The resurrected Tatanka Truck will serve Indigenous dishes all summer on Great River Road

The red Tatanka Truck, painted with a buffalo in the colors of the four directions (red, yellow, white, and black) and labeled with the words “Tatanka Truck Native American Foods” sits on a street on a sunny day. A tree and city buildings are visible in the background.
The Tatanka Truck near Mill Ruins Park.
Emily Halberg
Justine Jones is the editor of Eater Twin Cities.

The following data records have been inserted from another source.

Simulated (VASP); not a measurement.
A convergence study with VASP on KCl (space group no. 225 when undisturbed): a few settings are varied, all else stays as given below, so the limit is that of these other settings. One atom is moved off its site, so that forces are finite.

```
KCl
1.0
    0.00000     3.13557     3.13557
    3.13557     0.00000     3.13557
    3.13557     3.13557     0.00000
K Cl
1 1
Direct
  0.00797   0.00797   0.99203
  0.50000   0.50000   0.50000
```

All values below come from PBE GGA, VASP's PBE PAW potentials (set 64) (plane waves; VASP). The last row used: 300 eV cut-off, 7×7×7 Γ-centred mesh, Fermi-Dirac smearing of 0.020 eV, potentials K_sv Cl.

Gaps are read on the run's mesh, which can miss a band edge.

Big news from the Mill District: The Sioux Chef, the company behind James Beard-nominated Indigenous restaurant Owamni, announced on Instagram that it’s resurrecting its popular Tatanka Truck. The food truck will be parked outside Owamni near Mill Ruins Park all summer, starting this Thursday, May 19. Expect a menu of Indigenous tacos with an arepa-like base, salads, and more — the menu is still being finalized.

The Sioux Chef, helmed by James Beard-nominated chef Sean Sherman and co-owner Dana Thompson, first opened the Tatanka Truck in Minneapolis in 2015, in partnership with the Little Earth Community of United Tribes. The truck served dishes like bison tamales, smoked turkey wild rice bowls, and Three Sisters soup made with squash, beans, and hominy — all Indigenous foods from the Minnesota and Dakota territories — at locations around the Twin Cities. In 2017, the Sioux Chef announced on Facebook it was pausing operations to channel its resources toward opening Owamni and founding North American Traditional Indigenous Food Systems (NATIFS), a nonprofit that works to revitalize Indigenous foodways. The original food truck was sold to the White Earth Nation in northwestern Minnesota, to be used as a mobile food market.

The new Tatanka Truck is an exciting addition for Twin Cities diners eager to try the Sioux Chef’s lauded Indigenous dishes. Reservations at Owamni — where menu highlights include bison tartare with duck egg aioli, lake trout, and wild rice sorbet — book up months in advance. It’s also a boon for Owamni, says Thompson: The added kitchen space will help staff service the downstairs patio, where food truck diners can enjoy river views with their meal.

“The kitchen at Owamni is so small that it can barely support the top level of Owamni,” says Thompson. “When we expand our seating in the summer to include the outdoor seating on the upstairs patio, our kitchen is stretched so thin it can barely support it. To also be servicing the downstairs patio is completely outside the realm of possibility — so we essentially had to expand and buy another kitchen in the form of a food truck.”

Owamni has earned chef Sean Sherman two James Beard nominations this year: Best Chef: Midwest and Best New Restaurant. Sherman and Thompson opened the restaurant last summer, and quickly gained critical acclaim. The restaurant, which broke a Kickstarter crowdfunding record in 2016, features Indigenous ingredients like venison, duck, wild rice, root vegetables, and maple syrup — pork, beef, flour, white sugar, and other foods introduced by settlers are absent from the decolonized menu. Owamni perches on the banks of the Mississippi River, not far from St. Anthony Falls, which is known in the Dakota language as Owámniyomni.

Thompson says she expects that the Tatanka Truck will make a perennial appearance on Great River Road. “We’re excited to bring back the Tatanka Truck brand — we think it was a really strong brand,” says Thompson. “We’re excited to increase our visibility right next to Owamni so that people can see the diversity of what we’re offering from the Sioux Chef.”

For its opening weekend, the Tatanka Truck will be open Thursday, May 19 and Friday, May 20 from 3 p.m. to 8 p.m., and Tuesday, May 24 from 11 a.m. to 7 p.m. More hours will be announced soon.